Merle Miller’s landmark essay "What It Means to Be a Homosexual" first appeared in the New York Times Magazine in 1971, as we noted recently. But Dan Savage's foreword to the new Penguin Classics edition of the essay, On Being Different, is worth an excerpt all on its own:
Writing in 1971—when homosexuality was still a crime in a majority of states—Miller observed, "I think social attitudes will change, are changing, quickly, too." When I came out in 1981, telling my Catholic parents I was gay meant I would never marry, never have children, and that I would certainly never be trusted alone with someone else’s child.

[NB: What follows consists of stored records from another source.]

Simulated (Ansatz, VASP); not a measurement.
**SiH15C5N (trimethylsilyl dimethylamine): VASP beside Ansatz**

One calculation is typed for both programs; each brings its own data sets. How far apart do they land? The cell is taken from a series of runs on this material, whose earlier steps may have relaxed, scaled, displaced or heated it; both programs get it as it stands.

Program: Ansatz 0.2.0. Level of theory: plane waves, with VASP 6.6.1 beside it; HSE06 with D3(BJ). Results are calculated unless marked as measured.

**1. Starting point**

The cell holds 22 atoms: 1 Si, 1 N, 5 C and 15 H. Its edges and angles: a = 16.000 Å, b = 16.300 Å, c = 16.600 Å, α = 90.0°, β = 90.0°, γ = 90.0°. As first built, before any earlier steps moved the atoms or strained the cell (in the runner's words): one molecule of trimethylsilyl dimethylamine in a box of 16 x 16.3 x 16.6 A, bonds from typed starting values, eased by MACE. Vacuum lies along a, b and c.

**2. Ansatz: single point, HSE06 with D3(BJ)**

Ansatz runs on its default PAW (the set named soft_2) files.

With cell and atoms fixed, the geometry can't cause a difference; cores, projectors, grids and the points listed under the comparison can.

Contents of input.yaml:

But there I was, just four short decades after Miller wrote On Being Different, just three short decades after I sat down with my mother and forced the words "I’m gay" out of my mouth. There I was, sitting on a beach next to my husband, while our teenage son dove through waves with his friends, two boys who were entrusted to our care by their straight parents. … [N]ot once in all the time since we became parents has a straight parent expressed to us the slightest anxiety about his or her son or daughter spending time with D.J., or with us, or with our gay and lesbian friends, despite the best efforts of "Christian" conservatives to prop up the old bigotries and fears.
In the battle between reality and fundamentalism of all varieties, reality always wins – if it is given the freedom to breathe and we show the courage necessary to accept it. Even then it takes time. But when a truth has been suppressed by a massive lie for centuries, its eventual emergence is almost a miracle.